Angelica, Meghan and I are challenging ourselves to blog every day in May. Twenty-five days in and we are still going strong (even if I was a little under the weather this morning and it’s coming at you a bit late in the day). Today’s prompt: Favorite Quote.
Sometimes, a song lyric comes to me at the very time I need to hear it. A year ago, I was on the brink of an emotional breakdown because I felt stuck. Handmade Escapade was growing and becoming busier, Louis was growing and becoming busier and I still had my full-time desk job. I knew a decision needed to be made in order to be able to keep up with the two things I found most important: my family and my happiness.
My Pandora station started playing The Avett Brothers’ “Head Full of Doubt” song. And I knew it was being played just for me. One line in particular literally shouted out to me. It was meant for me to hear it.
[ my cuff was gifted to me by my incredibly talented friend Danielle from River Valley Designs. ]
Fear is what holds us back the most. My fear was that I was making a HUGE decision that could have a negative affect on my family of three. Bennett is a stay-at-home-dad and my income was the only thing keeping food on the table. Leaving a steady job to pursue a dream of mine was more than risky.
What if I fail?
What if I can’t handle working from home?
What if suddenly my business stops making us money?
But I didn’t let it stop me. I took these words to heart. Decided what I wanted to be and made it happen. And here we are, nearly a year later, and we are still making things happen. Bennett’s photography is growing, my business is continuing to develop at a steady pace and I get to spend time with my two incredible guys way more often. Win, win, win.
Sometimes, you just have to…
Decide what to be, and go be it.
What’s your favorite quote? What words move you?
I have to work so hard at focusing on this. It gets super cloudy up in my head sometimes and I get off track for what I want and what's the most important. Keeping that decision first and foremost is my struggle.
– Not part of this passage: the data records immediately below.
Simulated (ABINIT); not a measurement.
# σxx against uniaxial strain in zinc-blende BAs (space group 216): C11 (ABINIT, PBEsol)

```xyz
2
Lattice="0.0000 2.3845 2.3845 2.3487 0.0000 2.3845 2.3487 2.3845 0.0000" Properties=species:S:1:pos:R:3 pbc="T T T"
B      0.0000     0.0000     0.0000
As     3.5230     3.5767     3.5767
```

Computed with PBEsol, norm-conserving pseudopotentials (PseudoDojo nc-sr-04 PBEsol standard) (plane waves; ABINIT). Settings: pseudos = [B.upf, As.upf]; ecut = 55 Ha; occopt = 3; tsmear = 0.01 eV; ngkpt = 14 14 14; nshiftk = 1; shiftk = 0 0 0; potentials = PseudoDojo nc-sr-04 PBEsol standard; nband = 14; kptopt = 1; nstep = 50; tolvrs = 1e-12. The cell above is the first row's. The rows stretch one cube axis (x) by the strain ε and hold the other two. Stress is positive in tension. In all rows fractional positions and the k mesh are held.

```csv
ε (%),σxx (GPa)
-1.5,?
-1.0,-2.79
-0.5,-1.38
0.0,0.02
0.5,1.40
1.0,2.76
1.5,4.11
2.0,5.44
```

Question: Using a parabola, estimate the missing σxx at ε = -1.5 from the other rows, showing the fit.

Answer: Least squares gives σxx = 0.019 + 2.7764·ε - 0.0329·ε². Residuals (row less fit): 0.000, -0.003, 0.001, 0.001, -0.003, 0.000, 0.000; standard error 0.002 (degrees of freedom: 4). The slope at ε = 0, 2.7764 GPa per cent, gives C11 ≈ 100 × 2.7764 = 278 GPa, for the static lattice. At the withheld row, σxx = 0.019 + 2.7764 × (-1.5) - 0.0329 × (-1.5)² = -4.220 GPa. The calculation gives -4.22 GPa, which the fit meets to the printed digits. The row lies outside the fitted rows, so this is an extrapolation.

I love this quote! I have a difficult time facing my fears — probably because I feel like there is so much unknown about the different directions that I want to take. I need a reminder that sometimes you need to navigate those paths on your own and don't need hand-holding. This quote embodies that perfectly. <3
it really is a hard thing to make yourself do. But once you make a leap, just because the decision is based off of something you actually want to do, it feels really good. Fear of the unknown and all.
On top of the cuff that my friend had gifted me, I actually have these words in vinyl on my macbook. It's a great daily reminder to do what your heart wants, and not always what you head tells you to fear.